It’s mid November. Four new moons and five festivals—Lughnasaad, Mabon, Diwali, Halloween, Samhain—have come and gone since my last post. After vowing to be more consistent, I vanished after my third entry, stitched with roadside dust and the taste of adrenaline.
But maybe picking yourself back up and showing up again (and again), is its own kind of growth. Let this space be a living record, honoring both recovery and relapse.
I lost my car. I am not getting her back. My companion, my little anchor is not coming home. Since then, while I’ve been working on mobility, I have lost my routine and my endurance, bother literally and figuratively. I lost my momentum and, for a while, my words.
There’s a myth that writers must come back with something profound after the silence. I don’t have it yet. Or may be I do, but I haven’t identified it just yet? I’m living in liminality and I’m starting to believe that “not knowing” is the story.
I keep looking for some neat reflection or lesson I’m meant to wring from the mess. Maybe I’ve leaned into astrology too much searching for meaning, but the truth is: all I find is the ache of what’s different now. The days have changed—there’s anxiety in crossing the street, and a bus ride that takes an hour to cover what used to be a 15-minute drive, using the Go Train to be anywhere but in Hamilton. Even small things like grocery shopping are measured against the disappointment of having to choose between moving forward or waiting to be moved by something outside myself.
When you’ve lived for over a decade depending on such a resilient car, adapting to this speed is not easy. The transition from being able to lift 150 lbs to struggling to empty your dishwasher takes a real toll on your mental health.
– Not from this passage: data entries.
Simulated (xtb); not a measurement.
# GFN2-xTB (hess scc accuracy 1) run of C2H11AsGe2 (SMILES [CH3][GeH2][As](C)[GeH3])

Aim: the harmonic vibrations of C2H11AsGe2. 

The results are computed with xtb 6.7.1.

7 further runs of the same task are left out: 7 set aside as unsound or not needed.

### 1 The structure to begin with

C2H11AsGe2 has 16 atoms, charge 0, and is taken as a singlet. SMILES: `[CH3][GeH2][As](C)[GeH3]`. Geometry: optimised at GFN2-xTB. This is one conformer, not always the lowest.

Truthfully, I’ve felt inconsistent, tired, and a little unmoored. I have written, but most of my work is on paper. It took me 3 weeks to type an essay on credentialism for my consulting site. And while I’ve been able to use my desk since early October, the personal blog became a question: When do I return? What am I even returning to?
So I decided to first write just to name the absence, to hold space for the in-between. Maybe showing up is the new consistency? All I can offer is this: I’m still here. Still sorting. Still adapting to yet another life change.
I’ll keep trying, especially when I don’t know what comes next. And if you’re reading, I thank you.